Dale Earnhardt Sr ignored expert opinions and common sense regarding his safety equipment. NASCAR no longer gives it's competitors the luxury of stupidity.

Anonymous said...

Its great how all the NASCAR journalists give all the credit to NASCAR for the safer barrier when its the Indianapolis Motor Speedway and the IRL that spearheaded the project. NASCAR didn't think much about safety until their golden goose got cooked!

Anonymous said...

This time I have to defend David. The significantly increased safety in NASCAR is a continuing monument to what the Big E meant to the sport and his fans. He was a giant and a tribute to the American dream. His untimely demise was not in vain.

Also, my point about the COT is that now maybe the biased, NASCAR detractors in the media might have to admit that it has substantial, positive aspects.

Anonymous said...

It would really be nice if all the people giving credit to Nascar for all these safety improvements, would kindly read a little history. Lets all go back over 50, thats right, 50 years ago when Smokey Eunich designed and patented soft wall technology, at Daytona no less, only to be told it was "too expensive" by some guy named France! Drivers died every week in the early days of Nascar racing, to the point it was routine, due to the "high" cost of safety measures that track owners would'nt spend money on.

Anonymous said...

Don't forget to give credit where it is really due: Indianapolis Motor Speedway is responsible for the SAFER walls being at all the NASCAR tracks. NASCAR was dragging their feet on SAFER, saying it wasn't ready, it was for little cars, etc. IMS refused to remove the SAFER barriers for the Brickyard, and the rest is history...

Anonymous said...

Well said David.

Anonymous, we are all well aware of NASCARs history of not taking safety as seriously as they should have, and there have been far too many driver injuries and deaths because of it. But the bottom line is after the death of Dale Sr, NASCAR finally mandated that safety become a top priority. Yes, it’s a travesty that it took the death of one of the greatest drivers ever to finally get them to make the commitment, but thank God they did or we may be mourning another driver rather than watch him start 40th today.

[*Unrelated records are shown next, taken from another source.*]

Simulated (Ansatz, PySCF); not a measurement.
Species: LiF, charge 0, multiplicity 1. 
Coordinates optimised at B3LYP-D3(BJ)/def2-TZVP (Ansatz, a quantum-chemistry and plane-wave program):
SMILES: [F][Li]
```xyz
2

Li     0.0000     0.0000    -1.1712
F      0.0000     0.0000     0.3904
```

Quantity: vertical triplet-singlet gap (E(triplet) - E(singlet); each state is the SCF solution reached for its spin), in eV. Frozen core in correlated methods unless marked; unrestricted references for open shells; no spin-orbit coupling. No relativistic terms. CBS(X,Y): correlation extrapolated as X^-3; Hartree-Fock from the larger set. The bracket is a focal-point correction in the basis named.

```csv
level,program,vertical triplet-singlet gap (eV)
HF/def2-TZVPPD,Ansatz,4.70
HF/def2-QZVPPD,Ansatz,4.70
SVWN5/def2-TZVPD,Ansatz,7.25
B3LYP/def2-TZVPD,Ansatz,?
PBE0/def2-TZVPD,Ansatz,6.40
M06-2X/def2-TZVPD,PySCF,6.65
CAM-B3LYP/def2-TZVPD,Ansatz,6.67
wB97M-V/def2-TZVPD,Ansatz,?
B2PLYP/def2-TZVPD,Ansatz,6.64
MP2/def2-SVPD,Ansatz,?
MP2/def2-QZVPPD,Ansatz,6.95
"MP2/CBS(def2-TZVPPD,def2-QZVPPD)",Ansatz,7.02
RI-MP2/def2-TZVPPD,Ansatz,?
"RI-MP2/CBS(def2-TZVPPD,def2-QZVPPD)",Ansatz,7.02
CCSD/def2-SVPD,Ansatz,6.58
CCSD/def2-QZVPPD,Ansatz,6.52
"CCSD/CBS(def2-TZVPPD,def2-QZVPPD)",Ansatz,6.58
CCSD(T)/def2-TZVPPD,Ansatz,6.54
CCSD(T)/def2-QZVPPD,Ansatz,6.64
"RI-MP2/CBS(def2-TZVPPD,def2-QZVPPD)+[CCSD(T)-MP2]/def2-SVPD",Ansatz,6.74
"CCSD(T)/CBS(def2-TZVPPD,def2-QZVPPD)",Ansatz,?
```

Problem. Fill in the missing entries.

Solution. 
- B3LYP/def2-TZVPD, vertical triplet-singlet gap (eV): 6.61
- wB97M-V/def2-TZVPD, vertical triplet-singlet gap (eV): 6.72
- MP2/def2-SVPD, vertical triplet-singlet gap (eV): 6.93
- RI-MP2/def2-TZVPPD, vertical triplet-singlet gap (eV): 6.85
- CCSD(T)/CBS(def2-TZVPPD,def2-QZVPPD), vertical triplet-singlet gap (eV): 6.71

Michael, you need to chill out and re-read what David Poole wrote. He did nothing to disrespect the man, the bottom line is that it was his tragic death that finally got NASCAR to commit to safety, and it was that commitment that saved a young mans life on Friday.

Yes, its a shame that these safety commitments came too late for so many drivers, including Dale Sr, but lets at least acknowledge that, while still a dangerous sport, NASCAR is now as safe as it has ever been.

http://jetdryer.blogspot.com/

Anonymous said...

Let's not forget Adam petty,Kenny Irwin,Tony Ropper and in some part Ernie Irvine for Nascar starting to relize that a problem with safety in how racecars and tracks interact with each other Earnhardt just magnified it by 100 so alot of dead drivers saved mcdowells life...

Monkeesfan said...

Richard In NC - the only way the COT can earn positive commentary is if we see racing where the drivers universally say, "I can suck up in dirty air to anyone, I can pass anyone, nowhere is this car tight in dirty air," and it is reflected in well over 40 lead changes a race.

The COT not only is not producing this, it is just making aeropush worse. And its advertised safety improvement doesn't look so impressive anymore even with McDowell's enormous tumble.

When we talk about real improvement in safety, let's wait until NASCAR finally and permanently cuts horsepower to make it physically impossible to reach 170 at Texas.

I never bought that NASCAR got significantly safer after Earnhardt died - the sport certainly made changes, but the notion we won't see another dark run of fatalities again is wrong. And as for what "Big E" meant to the sport and his fans, he was Jack Tatum in a racecar, and ask the Stingleys what a competitor like that means to anything.

Anonymous said...

anon = "It would really be nice if all the people giving credit to Nascar for all these safety improvements, would kindly read a little history. Lets all go back over 50, thats right, 50 years ago when Smokey Eunich designed and patented soft wall technology"

I guess when you read through NASCAR history you failed to note the man was Smokey Yunick, not Eunich.

anon's nonsense aside, this subject as many here do has brought out the NASCAR haters. You know, the ones that jump at every oppotunity to bash France or anyone else tied to the organization.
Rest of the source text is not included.